Lee Brindley
Lee Brindley

Reputation: 6502

Searching objects who's timestamp is greater than X days

I've burnt myself out this week pretty bad! I'm failing with fixing a bug which should be solved with some basic mathematics.

I have some "Event" objects in my mongodb database, they get created with a date field, in a pre-save hook I calculate the day of year number and place that onto the model. E.g.

Jan 1st = 1

Jan 5th = 5

Dec 31 = 365

Users of my app can search for events which are X days ahead of the current date. My query is something like:

{
     day_number: { $gte: start_day, $lte: end_day}
}

Now the end of the year has come up, there is a logic bug.

Let's say for the inputs Dec 22 to Jan 2

My query is going:

{
    day_number: { $gte: 356, $lte: 2}
}

This of course returns no results, as no number is greater than or equal to 356 and less than or equal to 2.

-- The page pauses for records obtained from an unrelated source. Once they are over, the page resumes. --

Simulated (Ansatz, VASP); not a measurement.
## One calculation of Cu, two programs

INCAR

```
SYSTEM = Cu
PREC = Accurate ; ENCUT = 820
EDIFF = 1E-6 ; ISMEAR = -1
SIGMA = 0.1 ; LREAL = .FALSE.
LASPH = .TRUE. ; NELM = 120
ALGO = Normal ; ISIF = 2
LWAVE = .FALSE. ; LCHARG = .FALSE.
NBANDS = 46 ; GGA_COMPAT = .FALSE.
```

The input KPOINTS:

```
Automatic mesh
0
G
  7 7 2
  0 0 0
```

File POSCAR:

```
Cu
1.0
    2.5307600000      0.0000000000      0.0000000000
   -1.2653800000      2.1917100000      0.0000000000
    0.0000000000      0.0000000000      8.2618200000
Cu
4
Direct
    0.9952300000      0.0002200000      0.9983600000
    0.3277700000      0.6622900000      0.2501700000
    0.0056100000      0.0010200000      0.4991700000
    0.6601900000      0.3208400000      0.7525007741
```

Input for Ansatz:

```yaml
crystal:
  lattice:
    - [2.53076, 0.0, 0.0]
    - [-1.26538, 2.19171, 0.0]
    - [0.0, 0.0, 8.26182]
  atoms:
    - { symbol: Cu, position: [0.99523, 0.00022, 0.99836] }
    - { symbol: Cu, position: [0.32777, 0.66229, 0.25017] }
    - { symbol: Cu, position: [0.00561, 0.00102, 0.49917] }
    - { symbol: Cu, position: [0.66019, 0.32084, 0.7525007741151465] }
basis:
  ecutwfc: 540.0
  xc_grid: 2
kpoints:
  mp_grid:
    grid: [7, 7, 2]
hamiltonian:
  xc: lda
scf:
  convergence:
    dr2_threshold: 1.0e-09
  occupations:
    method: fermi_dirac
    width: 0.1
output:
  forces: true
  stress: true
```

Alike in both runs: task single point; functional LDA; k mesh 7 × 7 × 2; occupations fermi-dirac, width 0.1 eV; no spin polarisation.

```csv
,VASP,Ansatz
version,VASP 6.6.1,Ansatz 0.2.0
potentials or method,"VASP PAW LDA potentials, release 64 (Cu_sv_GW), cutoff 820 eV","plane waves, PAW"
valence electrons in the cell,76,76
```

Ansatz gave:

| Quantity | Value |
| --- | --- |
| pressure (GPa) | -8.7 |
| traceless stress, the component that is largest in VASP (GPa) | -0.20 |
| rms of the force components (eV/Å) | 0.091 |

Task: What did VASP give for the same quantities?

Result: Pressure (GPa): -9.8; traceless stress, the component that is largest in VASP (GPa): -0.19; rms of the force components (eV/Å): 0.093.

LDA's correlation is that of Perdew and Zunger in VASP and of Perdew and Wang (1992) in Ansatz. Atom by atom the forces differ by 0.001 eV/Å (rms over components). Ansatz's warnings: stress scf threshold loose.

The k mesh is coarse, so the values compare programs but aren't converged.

Any suggestions on a fix for this that doesn't involve butchering a albeit broken but simple query?

Upvotes: 0

Views: 39

Answers (2)

haltersweb
haltersweb

Reputation: 3149

You could test if the end day is smaller than the start day and then adjust end day like so:

var start_day;
var end_day;
var numDaysInbetween = 0;
var day_number = {}

/* test 1 */
start_day = 50;
end_day = 55;

/* test 2 */
start_day = 356;
end_day = 2;

if (start_day > end_day) {
  end_day += 365;
}
day_number = { $gte: start_day, $lte: end_day };

alert(day_number.$lte - day_number.$gte);

Upvotes: 2

Jesper We
Jesper We

Reputation: 6087

A majority of the time calculations in computer systems use the number of milliseconds elapsed since the rather arbitrary date 1970-01-01 0:00 as a sortable time variable.

You could apply the same principle but use the number of days since 2016-01-01, which would make Jan 2 == day 367. This way the query needs no change, your "hook" just needs a small mod.